Andrew Walters' 2010 archery buck

Andrew Walters’ 2010 archery buck

It was surreal. It seemed like it was straight out of a hunting program on television. The buck sauntered out a bedding thicket on a 40 acre tract I had permission to hunt and presented me with a 15 yard broadside shot. The buck dropped within eyesight. He missed Pope and young by 1/8th of an inch and weighed over 200 lbs. While it is one of my most fond hunting memories, there was much more work that went into the hunt than most realize.

I first got photos of the buck when he was beginning to grow his antlers. He and two other old bucks had their own little bachelor group. I kept tabs on them and knew their every move it seemed. I had the aforementioned buck patterned down to the minute on some occasions. Between trail cameras and scouting him from across a large agriculture field with binoculars, I knew how to harvest this buck.

Of course, nothing is ever as simple as initially thought to be. As most bucks do, he lost his velvet and the bachelor group disbanded. I saw the breakdown coming a week or so ahead of time. He seemed incredibly intolerant of the other bucks and I knew once the velvet was gone he would be too. I also knew that despite being a mature buck, he was still a creature of habit and with a little luck and a ton of planning, I would have my chance to harvest him.
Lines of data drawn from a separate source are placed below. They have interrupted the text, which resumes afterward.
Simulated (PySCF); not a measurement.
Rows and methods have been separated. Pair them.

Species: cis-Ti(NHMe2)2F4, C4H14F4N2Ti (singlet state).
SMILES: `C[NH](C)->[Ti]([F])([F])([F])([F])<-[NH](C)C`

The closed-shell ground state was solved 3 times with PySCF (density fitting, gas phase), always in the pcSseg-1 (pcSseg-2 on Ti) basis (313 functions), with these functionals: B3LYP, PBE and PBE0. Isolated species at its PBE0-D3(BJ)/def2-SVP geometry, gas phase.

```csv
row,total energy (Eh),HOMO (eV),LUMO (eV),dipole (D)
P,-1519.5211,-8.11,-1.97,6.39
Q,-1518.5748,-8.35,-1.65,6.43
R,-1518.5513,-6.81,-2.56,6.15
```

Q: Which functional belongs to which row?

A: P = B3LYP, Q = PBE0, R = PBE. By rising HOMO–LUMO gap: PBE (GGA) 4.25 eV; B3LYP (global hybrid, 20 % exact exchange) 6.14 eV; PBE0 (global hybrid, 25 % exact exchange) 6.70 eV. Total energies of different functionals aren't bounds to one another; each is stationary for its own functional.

I always made sure the wind was in my favor and hunted him hard when I could. It took three weeks before he finally scaled a somewhat dry creek bed and annihilated a holly tree at 20 yards. He then walked behind a muscadine grape vine allowing me to draw my bow, just as planned. He stopped at 15 yards and I threaded an arrow through two tulip poplars. That was the end of the line for the massive 8 point buck.

There are many reasons bucks do the things they do this time of the year. The problem is, it is tough to pattern them. While they are out establishing their dominance and surveying their home ranges, you can only hunt your setups and hope for the best. The buck survived predators, poachers, and vehicles. That was all luck. Hunting my stands properly only when the wind was right, the stand placement, lane trimming, archery practice, and the composure it took to harvest my largest buck with a bow, was a result of practice. I’ve always heard that luck is when preparation meets opportunity. I believe that and that’s how an awesome buck wound up in my trophy room.

This year, stick to your gut feelings. If the buck you are after disappears, don’t fret. He may be back sooner than you think. On the other hand, bucks from your neighboring properties may wander over to your neck of the woods. It is a two-way street. Don’t hunt hard, hunt smart. Sooner or later you’ll get your chance at a buck.